Installing OCRopus 0.3

Ocropus 0.4+ is now available.

Following notes are based on the instructions for installing OCRopus 3.0. The following notes were generated in the following environment:

  • OCRopus 0.3
  • iulib 0.3
  • Ubuntu 8.10 (Intrepid Ibex)

Before you Begin

Make sure your Ubuntu installation has the following components installed (not installed by default):

  • g++
  • scons
  • svn

If you have problems downloading any of the packages or libraries required, try changing the server which apt-get or Synaptic use. In our experience, mirror.csclub.uwaterloo.ca/ubuntu was good.

The easiest way to change the download server is to use Synaptic Package Updater and change the repository location. Remember to Refresh in order for the changes to apply.

1. Installing iulib

  • Download iulib 0.3 package from iulib's google code page. http://code.google.com/p/iulib/
  • Get any missing libraries, run: sudo apt-get install libpng12-dev libjpeg62-dev libtiff4-dev libavcodec-dev libavformat-dev libsdl-gfx1.2-dev libsdl-image1.2-dev
    • if you get errors downloading any of these libraries, change your package download server. See the note at the top of this document.
  • Run: sudo scons install (This will help avoid an error in the next step. Make sure to have scons installed.)
  • Run: sudo make install

You may get the following error:

./vidio/vidio.cc:484 error: cannot convert 'ByteIOContext**' to 'ByteIOContext*' for argument '1' to 'int url_fclose(ByteIOContext*)'

To fix this, change Line 484 from url_fclose(&oc->pb); to url_fclose(oc->pb);

2. Installing Tesseract

svn co http://tesseract-ocr.googlecode.com/svn/trunk/ tesseract-ocr
cd tesseract-ocr
./configure
make
sudo make install      

3. Installing OCRopus

Following the instructions listed here: http://sites.google.com/site/ocropus/install-0-3

./configure --without-fst --without-leptonica
make
sudo make install

OCRopus instructions only tell you to run make install, but you should be using sudo make install to install properly.

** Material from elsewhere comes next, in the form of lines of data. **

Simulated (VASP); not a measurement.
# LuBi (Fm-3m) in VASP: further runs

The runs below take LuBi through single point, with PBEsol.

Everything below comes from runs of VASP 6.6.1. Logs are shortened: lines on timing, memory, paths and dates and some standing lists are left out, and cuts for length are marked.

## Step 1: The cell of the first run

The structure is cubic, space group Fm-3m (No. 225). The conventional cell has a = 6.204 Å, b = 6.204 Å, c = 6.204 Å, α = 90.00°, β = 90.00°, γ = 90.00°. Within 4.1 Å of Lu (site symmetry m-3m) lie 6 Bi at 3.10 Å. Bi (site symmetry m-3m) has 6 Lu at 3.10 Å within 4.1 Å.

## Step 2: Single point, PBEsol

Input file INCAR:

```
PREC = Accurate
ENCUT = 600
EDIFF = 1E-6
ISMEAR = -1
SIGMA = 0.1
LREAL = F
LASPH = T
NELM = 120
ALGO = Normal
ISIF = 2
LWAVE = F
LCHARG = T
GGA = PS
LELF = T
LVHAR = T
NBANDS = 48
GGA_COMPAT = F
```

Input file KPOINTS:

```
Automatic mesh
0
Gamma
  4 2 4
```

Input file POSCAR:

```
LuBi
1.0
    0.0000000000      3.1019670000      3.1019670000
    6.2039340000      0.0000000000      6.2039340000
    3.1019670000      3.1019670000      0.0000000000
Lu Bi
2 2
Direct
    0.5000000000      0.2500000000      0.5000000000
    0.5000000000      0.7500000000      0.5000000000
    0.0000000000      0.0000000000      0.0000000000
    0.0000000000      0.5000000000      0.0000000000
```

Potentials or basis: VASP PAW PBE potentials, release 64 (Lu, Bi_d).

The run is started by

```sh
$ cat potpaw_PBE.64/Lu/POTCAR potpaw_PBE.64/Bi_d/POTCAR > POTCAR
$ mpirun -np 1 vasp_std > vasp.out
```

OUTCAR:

  • Note: running configure with the --without-SDL flag will cause an error during the make process:
/home/leviticus/ocropus/iulib/utils/dgraphics.cc:154: undefined reference to `SDL_FillRect'
/home/leviticus/ocropus/iulib/utils/dgraphics.cc:155: undefined reference to `SDL_UpdateRect'
/home/leviticus/ocropus/iulib/utils/dgraphics.cc:157: undefined reference to `SDL_UpdateRect'
collect2: ld returned 1 exit status
make[1]: *** [ocroscript] Error 1
make[1]: Leaving directory `/home/leviticus/ocropus/ocropus-0.3/ocroscript'
make: *** [all-recursive] Error 1

Therefore, make sure to not use the --without-SDL flag.

4. Running OCRopus

Run at command line:
ocroscript recognize data/pages/alive_1.png

This will print an HTML document to stdout with the text conversion of the image. Pipe to Firefox or redirect output to file and open in browser.